Sunday, January 31, 2021

12/27/2020: All Capitol Hill Can Agree -- Let's Help People with Disabilities Find Jobs!

There's one goal that Democrats and Republicans can get behind: Helping people with disabilities who are currently drawing Social Security to find paying work. 

The Biden campaign outlined several proposals to benefit Americans with disabilities -- starting with enforcing laws already on the books. Biden's disability goals include a whole section on expanding "competitive, integrated employment opportunities for people with disabilities." 

That's a welcome change. The Trump administration said that the country could save $49 billion over five years if only disabled Americans could join the work force and stop taking Social Security benefits. 

That figure is more like $3.5 billion over five years, according to Social Security expert David Weaver. "The vast majority of beneficiaries do not [work] for the simple reason that their health prevents them from working," he writes. 

Still, it's an attractive goal, if only to give people with disabilities the independence and agency many long for. 

But how do we do it? Weaver touts tweaking an existing program as a route to bipartisan action. That program is ‘Ticket to Work,’ created in 1999. 

TTW helps with planning (via Work Incentives Planning and Assistance organizations -- WIPAs -- who know the legal ropes), and job preparation and placement. 

The WIPAs guide the would-be working disabled through a mess of work incentives and another mess of tax regulations for the impact of earned income on Social Security benefits, among other things. 

Job prep and placement once went exclusively through state Vocational Rehabilitation agencies. [Full disclosure: I use two excellent hearing aids that were provided to me through a Texas VR program.] The TTW program added the option of using private-sector Employment Networks for job placement. 

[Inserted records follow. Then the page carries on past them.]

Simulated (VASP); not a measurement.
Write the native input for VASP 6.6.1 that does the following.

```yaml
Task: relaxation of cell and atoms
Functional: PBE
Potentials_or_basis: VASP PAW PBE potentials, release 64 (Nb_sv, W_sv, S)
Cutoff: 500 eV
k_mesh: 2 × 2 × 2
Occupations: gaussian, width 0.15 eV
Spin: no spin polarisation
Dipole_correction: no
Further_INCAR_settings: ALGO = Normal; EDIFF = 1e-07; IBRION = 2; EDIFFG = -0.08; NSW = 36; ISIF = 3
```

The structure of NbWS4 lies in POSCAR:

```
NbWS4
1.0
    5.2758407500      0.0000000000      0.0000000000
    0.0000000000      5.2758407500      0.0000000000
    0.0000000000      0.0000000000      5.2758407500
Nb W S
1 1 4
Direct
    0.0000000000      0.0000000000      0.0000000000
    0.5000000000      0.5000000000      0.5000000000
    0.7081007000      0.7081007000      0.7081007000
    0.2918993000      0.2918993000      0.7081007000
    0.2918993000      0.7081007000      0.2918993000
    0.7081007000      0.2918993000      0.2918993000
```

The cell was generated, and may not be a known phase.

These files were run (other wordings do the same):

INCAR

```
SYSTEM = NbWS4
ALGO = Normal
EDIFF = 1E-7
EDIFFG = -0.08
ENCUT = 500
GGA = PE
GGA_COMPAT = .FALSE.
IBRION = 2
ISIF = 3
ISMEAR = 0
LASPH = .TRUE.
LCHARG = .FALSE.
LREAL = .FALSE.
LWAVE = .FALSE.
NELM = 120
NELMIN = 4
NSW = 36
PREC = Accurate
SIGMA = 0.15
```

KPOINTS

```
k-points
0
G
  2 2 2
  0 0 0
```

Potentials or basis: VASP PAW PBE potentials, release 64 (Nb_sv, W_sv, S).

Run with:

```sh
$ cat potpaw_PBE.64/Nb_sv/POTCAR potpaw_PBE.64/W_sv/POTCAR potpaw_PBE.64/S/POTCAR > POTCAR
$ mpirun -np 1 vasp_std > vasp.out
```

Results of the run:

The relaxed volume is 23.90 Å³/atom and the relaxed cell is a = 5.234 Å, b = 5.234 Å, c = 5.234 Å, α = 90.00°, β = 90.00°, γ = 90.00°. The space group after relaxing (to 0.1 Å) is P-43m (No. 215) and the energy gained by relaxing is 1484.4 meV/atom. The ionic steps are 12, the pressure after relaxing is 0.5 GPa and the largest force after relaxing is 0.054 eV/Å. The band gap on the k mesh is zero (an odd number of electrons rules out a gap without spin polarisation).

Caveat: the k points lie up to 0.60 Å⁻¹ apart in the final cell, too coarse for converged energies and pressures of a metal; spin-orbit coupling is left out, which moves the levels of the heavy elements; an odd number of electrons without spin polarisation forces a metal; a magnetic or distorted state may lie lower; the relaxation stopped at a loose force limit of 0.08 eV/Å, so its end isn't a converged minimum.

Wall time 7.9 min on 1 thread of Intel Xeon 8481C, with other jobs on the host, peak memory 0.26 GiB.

Weaver says TTW could use more funding for WIPAs and a way for young people with disabilities to transition into the program. 

Sounds good to us! Let's get on our phones to Congress starting January 21st. 

Do you think that disabled people on Social Security who can work, even if it's menial work, should be required to take jobs? (We suspect that this was the unstated goal of Trumpian "reforms" in Social Security for the disabled.) If not, how can we make sure that the work option remains voluntary? Do you think people with disabilities should get a special boost when it comes to finding work -- i.e. employment incentives for the company that hires these people?